In fact, China and India were the only countries that suffered power outages due to the recent coal price hikes, while most of other countries, including Korea, remained more or less unaffected. The reason why China and India struggled is that the two depend highly on coal for power generation. Countries that had already made the transition to low-carbon power generation remained, by and large, unscathed despite the spike in coal prices. Recognizing the seriousness of the problem, the Chinese government eventually announced its plan to build 150 nuclear reactors to cut down carbon.

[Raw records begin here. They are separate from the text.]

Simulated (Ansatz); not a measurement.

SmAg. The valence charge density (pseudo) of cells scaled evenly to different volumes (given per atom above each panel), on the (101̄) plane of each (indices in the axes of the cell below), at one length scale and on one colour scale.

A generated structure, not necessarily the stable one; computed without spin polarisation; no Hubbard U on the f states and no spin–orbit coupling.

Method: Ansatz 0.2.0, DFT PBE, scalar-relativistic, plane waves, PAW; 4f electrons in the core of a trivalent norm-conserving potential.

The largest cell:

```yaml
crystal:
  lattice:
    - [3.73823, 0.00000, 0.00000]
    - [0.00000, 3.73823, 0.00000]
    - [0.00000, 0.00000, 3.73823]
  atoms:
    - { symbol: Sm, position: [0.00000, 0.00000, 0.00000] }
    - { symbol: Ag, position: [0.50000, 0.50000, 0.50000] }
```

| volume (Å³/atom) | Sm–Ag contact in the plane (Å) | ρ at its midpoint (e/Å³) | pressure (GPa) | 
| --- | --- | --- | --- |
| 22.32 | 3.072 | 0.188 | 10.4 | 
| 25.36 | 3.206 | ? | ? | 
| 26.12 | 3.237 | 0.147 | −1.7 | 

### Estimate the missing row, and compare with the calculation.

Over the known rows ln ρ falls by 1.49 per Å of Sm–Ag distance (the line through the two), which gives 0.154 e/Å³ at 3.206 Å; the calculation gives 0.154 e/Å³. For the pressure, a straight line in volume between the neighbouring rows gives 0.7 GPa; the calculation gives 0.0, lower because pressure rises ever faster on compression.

Greenflation, as illustrated thus far, can lead to inflation, creating global economic burden. Therefore, it is crucial to accelerate the transition to green energy while, at the same time, introducing measures to effectively respond to the potential inflation pressures that may arise in the process. Governments and companies are already exploring a wide range of measures, including utilization of alternative energy sources and development of carbon reduction technologies.




SK Group is also working towards the goal of achieving net zero through ESG management. In June 2021, SK Group launched the “SK Carbon Reduction Certification Center,” designed to reaffirm its commitment to net zero and support the efforts to establish and implement a new-zero roadmap. The SK Carbon Reduction Certification Center aims to enhance SK Group’s commitment to carbon reduction as well as its credibility and integrity in such efforts; to internalize eco-friendly management; and to upgrade the environment business capabilities, including identifying and eliminating sources of carbon emissions. SK member companies are carrying out activities to reduce carbon and maximize energy efficiency in line with their respective business models.




The Industrial Revolution has powered advances in human civilization, but at the same time, brought about a wide range of problems in human rights and environment. Similarly, ICT-driven developments have left us with a new set of problems in privacy, copyright, and cybersecurity. Humanity has always managed to address the new challenges during these transitional periods to strive for a better world. We will do the same with greenflation. ESG is an inevitable mission in the journey towards addressing the climate crisis and creating a sustainable future. To be the market leader in the future, businesses will have to set a long-term vision for ESG and underpin the vision with practical action plans to be systematically implemented.